KERSASP ‘KERSIE’ SHEKHDAR
NATURE-LOVER, PHOTOGRAPHER & WRITER FROM KARACHI, PAKISTAN
Website: clippings.me/penforhire
I used to be an avid gardener in my youth but because I am now a busy writer I have to be a casual gardener. However, I am and always will be a Nature Lover first and foremost. As a professional and vocational writer I have authored pieces on quite a variety of subjects which have been published on an equally motley collection of websites.

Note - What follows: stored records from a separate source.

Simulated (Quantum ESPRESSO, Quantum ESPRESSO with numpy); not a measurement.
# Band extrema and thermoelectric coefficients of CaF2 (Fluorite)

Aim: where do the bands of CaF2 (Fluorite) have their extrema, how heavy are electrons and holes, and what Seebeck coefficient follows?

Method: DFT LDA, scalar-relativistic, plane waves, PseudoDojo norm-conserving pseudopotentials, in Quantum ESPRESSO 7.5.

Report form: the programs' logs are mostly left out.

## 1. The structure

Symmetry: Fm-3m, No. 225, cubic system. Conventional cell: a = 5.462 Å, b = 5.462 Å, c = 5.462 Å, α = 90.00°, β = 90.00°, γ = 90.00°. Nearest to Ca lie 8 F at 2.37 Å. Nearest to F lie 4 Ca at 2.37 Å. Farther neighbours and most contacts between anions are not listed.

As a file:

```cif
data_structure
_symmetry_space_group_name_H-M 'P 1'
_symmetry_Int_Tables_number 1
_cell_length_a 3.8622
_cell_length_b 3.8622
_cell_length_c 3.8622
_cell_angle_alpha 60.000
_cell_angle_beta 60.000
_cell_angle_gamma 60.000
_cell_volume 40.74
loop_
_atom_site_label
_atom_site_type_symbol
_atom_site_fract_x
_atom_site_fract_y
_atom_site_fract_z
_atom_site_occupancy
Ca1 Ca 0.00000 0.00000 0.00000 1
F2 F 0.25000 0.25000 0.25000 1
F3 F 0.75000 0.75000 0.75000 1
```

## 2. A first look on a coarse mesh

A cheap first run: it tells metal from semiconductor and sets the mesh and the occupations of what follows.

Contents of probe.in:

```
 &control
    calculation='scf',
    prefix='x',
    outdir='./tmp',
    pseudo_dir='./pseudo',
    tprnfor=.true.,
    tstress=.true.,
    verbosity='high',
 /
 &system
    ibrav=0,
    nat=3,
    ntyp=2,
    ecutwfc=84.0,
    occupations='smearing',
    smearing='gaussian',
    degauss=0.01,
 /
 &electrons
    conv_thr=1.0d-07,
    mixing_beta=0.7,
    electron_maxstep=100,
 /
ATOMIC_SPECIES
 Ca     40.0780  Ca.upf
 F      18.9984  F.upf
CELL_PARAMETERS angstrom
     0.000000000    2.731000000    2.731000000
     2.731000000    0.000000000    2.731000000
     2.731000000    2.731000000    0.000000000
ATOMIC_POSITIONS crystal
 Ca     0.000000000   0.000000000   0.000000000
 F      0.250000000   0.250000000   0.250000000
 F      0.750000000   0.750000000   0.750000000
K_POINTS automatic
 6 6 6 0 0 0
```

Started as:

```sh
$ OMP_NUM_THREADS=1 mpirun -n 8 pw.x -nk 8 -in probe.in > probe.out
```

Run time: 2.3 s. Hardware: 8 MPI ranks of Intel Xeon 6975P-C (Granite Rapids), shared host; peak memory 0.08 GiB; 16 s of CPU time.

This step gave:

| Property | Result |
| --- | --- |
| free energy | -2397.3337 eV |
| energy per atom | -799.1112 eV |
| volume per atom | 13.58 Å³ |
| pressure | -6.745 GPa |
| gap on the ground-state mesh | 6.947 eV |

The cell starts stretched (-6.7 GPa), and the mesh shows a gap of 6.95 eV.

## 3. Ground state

I have a strong preference for low-care flowering evergreen bushes that bear clusters and bunches of brightly-coloured florets for months on end. Duranta erecta, Lantana camara, and perennial Verbenas are favourites. In more trouble-free and leisurely days I used to grow, among other flowers, Zinnias and Pansies which are my favourite annuals. I love Azaleas, dislike cactuses, and am indifferent to roses. I suppose my ‘softest spot’ is for Gerberas because those are the plants through which my beloved grandfather kindled a lifelong love of gardening and nature within me.
I wish I could say I have a ‘Gardening Philosophy’ but I don’t. I try to be sensible and work with and within Nature and my capabilities. I simply hate it (with a vengeance) when something terrible happens because I did something I shouldn’t have done.
I don’t believe in being weed-happy. If you see something sprouting and you do not positively identify it as an unwanted weed, give it a chance. Perhaps Persephone has sent you a gift? Among such gifts sent to me are Bluebell Vine or Blue Pea and a Cardinal Flower lookalike.
My busy lifestyle has also reduced the time I now have for DIY using my hand tools – what a pity to have an Allen socket-and-wrench set, Vise-Grips, and such, and not put them to regular use. However, I still do the odd simple job and am reasonably handy in and around the house with my fairly comprehensive collection of both brand-name and Chinese no-name tools.
What are some of the must-have tools you’d recommend for beginner gardeners?
“If you live in a flat and have a balcony garden, you can get by with a trowel, fork, and cultivator, best bought as a set. Add to that a pair of secateurs and a watering can, and you’re all set.
Now if you have a little garden of your own in which you will prepare beds and grow plants (but not bushes, climbers, or trees), add a pair of gardening gloves and a shovel and a Dutch hoe, draw hoe, or both. If your garden has stony, calcareous, or simply compressed soils, also get a gardening pick.
Next, get a hosepipe of the appropriate length. A wheelbarrow will be very useful to move soil, manure, and sand, and to cart away cuttings, leaves and such.
If you have dense shrubs and bushes, your next buy should be a bypass loppers to keep things trim and tidy. If you have small trees or much deciduous shrubbery, a rake will be a smart buy.
Finally, if you have bushes or climbers with stout branches or have small trees with thin limbs, get that most underrated of garden implements, an anvil loppers. An anvil loppers is for a markedly different purpose to, and is also handled very differently than, a bypass loppers.”